The digital revolution has brought about a world where an abundance of data and information is just a click away. The data created from those clicks and views bring benefits but also come with the responsibilities of building trust, providing protection and fostering transparency for data.
Alongside other major industry power players, Nielsen thought leaders recently facilitated a discussion on these hot-button topics at Advertising Week New York 2018.
Questions persist around how the industry can foster an environment of trust and transparency as the media business is undergoing a period of rapid evolution. “Anything less than the correct path forward could not just hinder consumer trust, but impact bottom lines,” said Megan Clarken, President of Nielsen’s Watch Business, during her main stage talk (pictured above).
“We owe it to ourselves as an industry and we owe it to the consumers that we serve…to not mess with this [trust]. To make sure that we get this right,” said Megan. “We welcome the work that’s going on at the moment, whether that be GDPR or anything that’s going on to tighten up security, tighten up the privacy and protect the consumers that are our clients.”
Following Megan’s talk, she introduced a spirited panel discussion moderated by Peter Bradbury, EVP, National Media Client Services at Nielsen. Among other topics, the panel spoke about the responsibility of industry players to be protectors of data while also using its granularity to unlock insights that propel businesses to new heights and drive client value.
The panel included representatives across key areas of the media industry, with Tom Ziangas (SVP, Research & Insights, AMC Networks Inc.), Brad Smallwood (VP, Marketing Science, Facebook), Michele Donati (SVP & Managing Director, WHERE Group, Horizon Media), and Jed Dederick (VP, Business Development, The Trade Desk) all joining Peter on stage.

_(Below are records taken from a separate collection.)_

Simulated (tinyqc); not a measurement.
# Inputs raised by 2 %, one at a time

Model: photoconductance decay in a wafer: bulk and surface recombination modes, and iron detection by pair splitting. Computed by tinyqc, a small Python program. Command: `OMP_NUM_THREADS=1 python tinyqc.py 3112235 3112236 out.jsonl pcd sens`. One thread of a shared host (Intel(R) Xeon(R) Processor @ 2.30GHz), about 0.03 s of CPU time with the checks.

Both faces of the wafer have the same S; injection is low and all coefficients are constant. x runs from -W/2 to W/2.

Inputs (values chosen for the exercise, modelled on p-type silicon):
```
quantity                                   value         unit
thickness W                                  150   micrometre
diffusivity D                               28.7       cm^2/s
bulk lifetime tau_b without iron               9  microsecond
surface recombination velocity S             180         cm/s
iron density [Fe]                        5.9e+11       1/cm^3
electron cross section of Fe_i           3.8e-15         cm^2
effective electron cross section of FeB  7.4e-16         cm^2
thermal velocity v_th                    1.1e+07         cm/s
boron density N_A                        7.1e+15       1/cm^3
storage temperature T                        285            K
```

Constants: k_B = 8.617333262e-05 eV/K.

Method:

“We have a responsibility to have a platform that is safe…that consumers and people can trust,” said Brad.
The panelists expressed how their companies have put privacy at the forefront of their concerns, acknowledging that the troves of data in the digital world bring about not only exciting, new opportunities, but also a requirement to protect it.
Tom noted that the data AMC leans on for decisioning needs to be trusted as well.
“I need to make sure that the data inputs that are coming in are data inputs that we believe in and have a level of [trust] to [them],” said Tom. “There’s a level of trust that comes with the Nielsen name and the data that we get, and I think that’s really, really important.”
Jed explained that transparent, trusted and reputable data is paramount for the industry, especially for advertisers looking to deliver relevant ads to consumers.
“As we improve the consumer experience of advertising, they’re trusting us to use their data in positive ways and to improve their experience of just consuming content…The conversation gets a whole lot better,” Jed added.
While companies are ultimately competing with one another in the space, a push toward more collaboration and connectivity between entities was also discussed. This included working towards common standards and collaborative consumer trust initiatives, as well as a need for common languages that are transparent and open to accreditation.
“The days of the wild west are over,” said Michele. “Buyers and sellers are getting much closer…now we’re much more transparent with our media owners…and they’re much more transparent.”